After the file is written in the deduplication storage device 40 from the backup server 20, chunks created in the chunk dividing process are stored in the chunk holding region 26 of the backup server 20 (step A9). At this time, the total amount of data of the chunks created in one backup is larger than the capacity of the chunk holding region. As such, the chunks to be held in the chunk holding region 26 are selected according to a rule such as LRU.

<Restoration Target Update Process>

Next, a process of updating a restoration target of each backup server 20 after backup will be described with reference to the flowchart of FIG. 8.

Upon completion of backup, first, the backup management server 30 copies information of the restoration target file tables 27 and the chunk tables 28 stored in all backup servers 20, to the backup management server 30 (step B1). Thereby, information of all of the restoration target files and the chunks, generated in the previous backup, is collected in the backup management server 30.

Next, from the information of all of the files and the chunks of all restoration target file tables 27, files containing the same chunks are checked. Then, a group (or a cluster) is created by integrating the files including the duplicate chunks (step B2). Even in the case where two files does not include the same chunk, when the two files share a chunk of the same third file, the two files are put in the same group. This means that another file that shares at least one chunk with the files included in the same group because a duplicate chunk is included, is also included in the same group.

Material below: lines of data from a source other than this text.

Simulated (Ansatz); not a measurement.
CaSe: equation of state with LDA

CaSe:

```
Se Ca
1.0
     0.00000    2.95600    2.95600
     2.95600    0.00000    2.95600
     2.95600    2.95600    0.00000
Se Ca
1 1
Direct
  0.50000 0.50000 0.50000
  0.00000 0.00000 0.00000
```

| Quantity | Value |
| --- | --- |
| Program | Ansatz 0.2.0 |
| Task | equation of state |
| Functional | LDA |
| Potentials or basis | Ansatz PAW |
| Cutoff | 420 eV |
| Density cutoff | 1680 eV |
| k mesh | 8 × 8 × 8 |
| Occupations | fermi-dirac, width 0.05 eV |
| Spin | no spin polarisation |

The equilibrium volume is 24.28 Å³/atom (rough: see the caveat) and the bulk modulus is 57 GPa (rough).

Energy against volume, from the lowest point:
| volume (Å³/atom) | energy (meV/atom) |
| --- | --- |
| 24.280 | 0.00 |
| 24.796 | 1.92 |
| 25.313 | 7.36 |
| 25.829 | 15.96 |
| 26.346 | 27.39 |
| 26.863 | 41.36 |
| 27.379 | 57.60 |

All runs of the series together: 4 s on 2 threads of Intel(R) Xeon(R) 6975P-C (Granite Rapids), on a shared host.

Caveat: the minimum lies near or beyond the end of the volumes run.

An example of creating a group will be described with reference to FIG. 6. First, it is assumed that a file F1 is configured of chunks c1, c2, and c3, a file F2 is configured of chunks c1 and c4, a file F3 is configured of chunks c3, c5, and c6, a file F4 is configured of chunks c7 and c8, and a file F5 is configured of chunks c7, c9, and the like. In this case, as both the file F1 and the file F2 include the chunk c1, they are included in the same group G1. Further, as both the file F1 and the file F3 include the chunk c3, they are included in the same group G1. Accordingly, although the file F2 and the file F3 do not have the same chunk, all of the files F1, F2, and F3 are included in the same group G1. Meanwhile, both the file F4 and the file F5 include the chunk c7. However, they do not have a chunk that is the same as that in the files of the group G1. Accordingly, the files F4 and F5 are included in a group G2 different from the group G1.

Through the aforementioned process, a plurality of groups of files having duplicate parts are created. There also remain a plurality of files not having a duplicate chunk and not included in any group.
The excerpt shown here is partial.